Washington, 10 July 1997 (RFE/RL) - In dealing with the countries of the former Soviet Union, American agriculture has followed an old adage that says "when life hands you a lemon, make lemonade."

In the 1980s, American farmers were selling over 30 million tons of grain per year to the USSR, providing hundreds of millions of dollars of export earnings to the United States.

When the Soviet Union broke up, however, that golden market dried up and U.S. exports of grains dropped 87 percent - estimated at under four million tons this year. That could have sent U.S. agriculture into a depression and it did jolt farmers and exporters alike.

Yet today, just five years later, the U.S. Agriculture Department says America "adjusted to the collapse in grain sales" and has now positioned itself as the largest supplier of meat to all of the republics of the former Soviet Union, including the Baltic countries.

The former Soviet republics imported a record two million tons of meat from outside countries in 1996 - mostly from the U.S. - and are expected to match or exceed that level this year. The department says that since 1992, the region's imports of meat have about quintupled and will remain high well into the next century.

The reason is simple, says the department's latest analysis of international agriculture and trade in the Newly Independent States and the Baltics. Meat production generally is so inefficient and so unproductive that domestic producers cannot compete, says the report, and the people - with their own incomes reduced - are voting with their rubles and hryvnias for cheaper but better quality imports. They've also shifted from pork and beef to poultry as part of that phenomenon. And therein is the seed of the adjustment U.S. farmers made to the changed situation in the old USSR.

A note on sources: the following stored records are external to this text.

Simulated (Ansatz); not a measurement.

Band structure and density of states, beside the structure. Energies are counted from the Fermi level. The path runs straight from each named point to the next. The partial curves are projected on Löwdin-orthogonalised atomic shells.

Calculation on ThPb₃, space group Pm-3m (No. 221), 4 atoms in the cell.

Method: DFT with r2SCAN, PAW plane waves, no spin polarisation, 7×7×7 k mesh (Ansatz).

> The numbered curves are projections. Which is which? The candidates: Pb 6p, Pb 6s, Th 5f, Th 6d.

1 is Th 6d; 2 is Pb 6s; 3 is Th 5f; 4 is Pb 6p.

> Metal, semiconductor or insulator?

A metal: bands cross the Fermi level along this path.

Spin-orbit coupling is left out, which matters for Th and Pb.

Grain and poultry are generally not produced by the same farmers in the U.S., so it wasn't simply a matter of the average farmer reducing wheat planting and adding more chickens. Instead, it was the poultry farming industry itself which saw the opportunity and acted.

U.S. consumer demand for poultry was growing significantly in the early 1990s. However, Americans prefer the white meat of birds, so while poultry breeders worked to develop chickens and turkeys with more white meat, there was a huge surplus of the dark meat that didn't sell well in U.S. stores.

That was the moment when the Soviet Union broke up and, without the money to continue buying expensive U.S. and Canadian wheat, livestock producers in Russia, Ukraine and other countries immediately began reducing their herds and cutting their production.

But people wanted meat and the U.S. poultry producers stepped into a natural market - consumers who prefer the very dark meat they couldn't sell in the U.S.

This adjustment to the market - making lemons into lemonade - was so successful that now poultry meat is the largest single product the U.S. sells to the entire region - including non-agricultural products. In fact, says the department, America sold more than $1 billion worth of poultry meat to these countries in the calendar year 1996 alone. Total U.S. agricultural sales to the region are projected to grow over 10 percent in the current year, as both meat and other consumer-ready products such as fresh and processed fruits and vegetables, nuts and beverages, continue to appeal to consumers throughout the region, especially in the major cities.

Meantime, local meat production continues to fall. Poultry production in Russia has declined 60 percent since reforms began.

The problem, says the U.S. analysis, is the continued lack of an institutional environment that encourages the productive use of resources, especially the lack of land reform.

Land markets perform three important functions in developing efficient production and well functioning markets, says the report. First, by assigning a positive price to land, markets curtail its wasteful overuse - former collective farm managers tend to simply sow larger, less productive areas, instead of realizing the land itself has a value and requires prudent care.

Secondly, says the report, markets allow land to be used as collateral for investment loans, without which there is very little investment in farming.

And third, markets for land and provisions for bankruptcy provide an incentive to management to avoid insolvency. But even without land privatization, agriculture could be improved in these countries by constructing better commercial infrastructure, storage facilities, better roads and market information systems. As it stands, says the report, official statistics in the entire region show that "private plots and private farms constitute virtually the only financially viable part of farming."

The report doesn't say what happened to those American farmers who raised the grain that is no longer sold to the ex-USSR. But other reports show that they're still in business and now selling their grain to new markets in Asia and Latin America. In fact, the U.S. expects to export over 110 million tons of wheat alone this year, down only slightly from the year before.